John Ireland's paternal grandfather, William De Courcy Ireland (1835–1902), a TCD graduate, pursued an unorthodox career as an uncovenanted civil servant in colonial British Burma, where he published works on Anglo-Indian and traditional Burmese law, and rose to the rank of commissioner. John Ireland's father, probably born in Burma, and educated in Ireland and Germany, became an officer in the 36th Sikhs, Indian Army; a facile linguist, he mastered several of the local languages, briefly played first-class cricket, and married Ireland's mother while on home leave in Devon. On the outbreak of the first world war, he accompanied his regiment as part of an Anglo–Japanese expeditionary force that besieged the German-controlled Chinese port of Tsingtao (Qingdao); contracting typhoid fever, he died in Beijing (January 1915), reputedly declaring on his death bed: 'Don't let that child join the British army.'
Childhood and youth By this time John was being reared, variously in Ireland and in Devon, by his paternal grandmother (née Algie); from a Connacht family of Huguenot ancestry, she was a liberal protestant and ardent Irish nationalist, who instilled in John a strong sense of Irish identity. John's mother remained for the duration of the war in India, where she married secondly a Dutch national of Jansenist religious outlook; on their moving to England (c.1919), John joined them in their London flat in Portman Square.
His pre-university education was largely unhappy. After attending a Church of Ireland preparatory school in London (about which he remembered a regime of Dickensian cruelty), he transferred to a preparatory school in East Anglia. He then attended Marlborough College, a public school in Wiltshire, which he found pervaded by the British class system, and where he developed 'a real hatred of the British establishment' (Irish Times, 24 August 1991). School holidays were divided between stays in Ireland with his grandmother (whom John remembered as 'the light of my childhood' (Seafaring Irish, CD)), who insisted that he learn the rudiments of the Irish language, and with his mother and stepfather in Rome. (A catholic and Italophile, from the early 1920s his mother lived permanently in Italy, eventually in a monastery.) His stepfather, whom John intensely disliked ('I had this dreadful stepfather, and I ran away from everything he suggested' (Irish Times, 9 August 1983)), drafted an education that would prepare the boy for a pensionable career in the British civil service. Owing to the distinct belief systems of his principal adult relatives, in what Ireland remembered as 'the battle of my future' (Seafaring Irish, CD), his stepfather desired that he be educated protestant, his mother catholic, and his grandmother 'Irish'.

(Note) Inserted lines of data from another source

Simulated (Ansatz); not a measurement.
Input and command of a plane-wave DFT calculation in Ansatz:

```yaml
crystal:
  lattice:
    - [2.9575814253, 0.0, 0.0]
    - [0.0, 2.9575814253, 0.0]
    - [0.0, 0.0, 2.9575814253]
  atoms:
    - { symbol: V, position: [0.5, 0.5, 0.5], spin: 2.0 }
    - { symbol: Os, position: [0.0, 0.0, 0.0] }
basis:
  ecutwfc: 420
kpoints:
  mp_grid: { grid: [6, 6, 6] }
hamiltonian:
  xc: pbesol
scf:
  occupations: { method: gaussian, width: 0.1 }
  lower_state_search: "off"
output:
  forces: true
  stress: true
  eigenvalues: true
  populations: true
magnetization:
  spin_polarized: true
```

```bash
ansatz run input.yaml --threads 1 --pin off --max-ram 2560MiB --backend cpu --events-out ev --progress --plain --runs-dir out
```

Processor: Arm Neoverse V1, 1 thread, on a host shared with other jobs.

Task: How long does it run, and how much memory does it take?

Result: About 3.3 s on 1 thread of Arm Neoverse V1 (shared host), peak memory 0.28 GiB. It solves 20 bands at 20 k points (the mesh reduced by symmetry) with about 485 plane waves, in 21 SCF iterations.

Fascinated by the sea from early childhood, and entertaining boyhood dreams of becoming a seaman ('to the horror of the lot of them' (Seafaring Irish, CD)), at age 17 Ireland abruptly left Marlborough and travelled to Rotterdam where he signed as a steward on a Dutch cargo ship bound for Buenos Aires. Finding life aboard a Dutch merchantman 'far more civilised than an English public school' (Sheehy, 13), he spent the next year on voyages between Europe and South America, and seized the opportunity to teach himself Spanish and Portuguese. His experiences and observations (especially of the contrasts between opulent wealth and wretched poverty in Latin America) awakened his social conscience. The year at sea thereby engendered the three dominant themes of his life: the sea, social justice, and internationalism.
Oxford; Manchester; Donegal Having privately sat, prior to his departure, an entrance examination and won a scholarship, on returning to England he read history at New College, Oxford (c.1930–34), as the college's first ever scholarship student. University holidays were spent at merchant seafaring or canoeing on British rivers and canals. Active in the university's Irish society, he also joined the Liberal club (attracted to the political party most closely associated historically with Irish home rule), before gravitating toward more leftist politics. He married (1932) Beatrice 'Bet' Haigh (qv) (1911–99), an English woman of half-Irish ancestry who worked in a family enterprise, the so-called 'Irish café', a haunt of Oxford leftists. Enjoying a remarkably warm, mutually supportive, and cooperative marriage, which produced one son and two daughters, John often stated that he was one half of a team, and described his sixty-seven years of married life as 'a time of constant joy and interest, and frequently of excitement and positive emotion' (Seafaring Irish, CD liner notes).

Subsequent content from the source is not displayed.